In this case, multiple parties were involved in the scheme. Rashwan conspired with Walker, Hancock, and Hajez to defraud the United States government and obtain immigration benefits to which he was not entitled. Hajez conspired with Rashwan to procure a sham marriage by seeking out a woman who would be willing to wed Rashwan for monetary payment. Walker agreed to enter into a marriage with Rashwan to fool the INS and, together with Rashwan, made false statements to the INS. Hancock pretended to be Rashwan's wife on several occasions in furtherance of the conspiracy and also threatened Walker when Walker did not want to continue with the scheme. Rashwan's friends pressured Walker to go to the INS with him when Walker wished to abandon the plan. And the consequences of these actions fell not on the actors themselves, but instead on the government that they were attempting to defraud. This marriage fraud scheme is thus dissimilar to classic Wharton's Rule crimes and the Rule cannot bar a conspiracy conviction.

Rashwan next argues that the government improperly prosecuted him for identification fraud under 18 U.S.C. § 1028(a) (1) which punishes any individual who "knowingly and without lawful authority produces an identification document or a false identification document." Rashwan contends that he merely obtained a false identification card, learner's permit, and driver's license, but that he did not produce them within the meaning of the statute. Rashwan, however, cannot insulate himself from punishment by manipulating innocent third parties to perform acts on his behalf that would be illegal if he performed them himself.

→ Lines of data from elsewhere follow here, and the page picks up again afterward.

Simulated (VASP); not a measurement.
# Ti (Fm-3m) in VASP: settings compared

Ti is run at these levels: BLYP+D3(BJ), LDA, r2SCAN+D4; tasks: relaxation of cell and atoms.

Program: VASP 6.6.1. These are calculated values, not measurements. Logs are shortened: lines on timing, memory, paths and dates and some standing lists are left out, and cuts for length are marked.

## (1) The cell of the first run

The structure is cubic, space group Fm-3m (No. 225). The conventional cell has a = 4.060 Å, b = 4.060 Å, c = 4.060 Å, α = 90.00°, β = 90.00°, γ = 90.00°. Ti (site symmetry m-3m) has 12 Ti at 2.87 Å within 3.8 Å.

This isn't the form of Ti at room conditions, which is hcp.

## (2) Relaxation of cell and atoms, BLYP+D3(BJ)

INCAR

Whether or not Rashwan physically produced the false documents himself is irrelevant to his conviction. Title 18 U.S.C. § 2(b) makes clear that " [w]hoever willfully causes an act to be done which if directly performed by him or another would be an offense against the United States, is punishable as a principal." 18 U.S.C. § 2(b). Rashwan aided and abetted the production of false identification documents by providing false information to the DMV with the specific intent that the agency would then produce a false identification document for him. Because Rashwan specifically intended for the DMV to issue a fraudulent identification card and license, it does not matter whether the clerk who actually produced the license also had any intent to commit the crime. See United States v. Ruffin, 613 F.2d 408, 412 (2d Cir. 1979) (conviction proper even when defendant acts through innocent agents who do not themselves intend to break the law).

It is clear, moreover, that conviction on an aiding and abetting theory is proper, even if the government did not specifically charge Rashwan under 18 U.S.C. § 2. " [A] defendant can be convicted as an aider and abettor even though he was indicted as a principal for commission of the underlying offense and not as an aider and abettor." United States v. Scroger, 98 F.3d 1256, 1262 (10th Cir. 1996) (citation omitted). Aiding and abetting "is not an independent crime under 18 U.S.C. § 2." Id. Section 2 merely obviates the need for awkward phrasing and strained readings of statutes by making clear that in all crimes an accessory will be punished as a principal. Thus, aiding and abetting "is implicit in all indictments." United States v. Dodd, 43 F.3d 759, 762 n. 5 (1st Cir. 1995).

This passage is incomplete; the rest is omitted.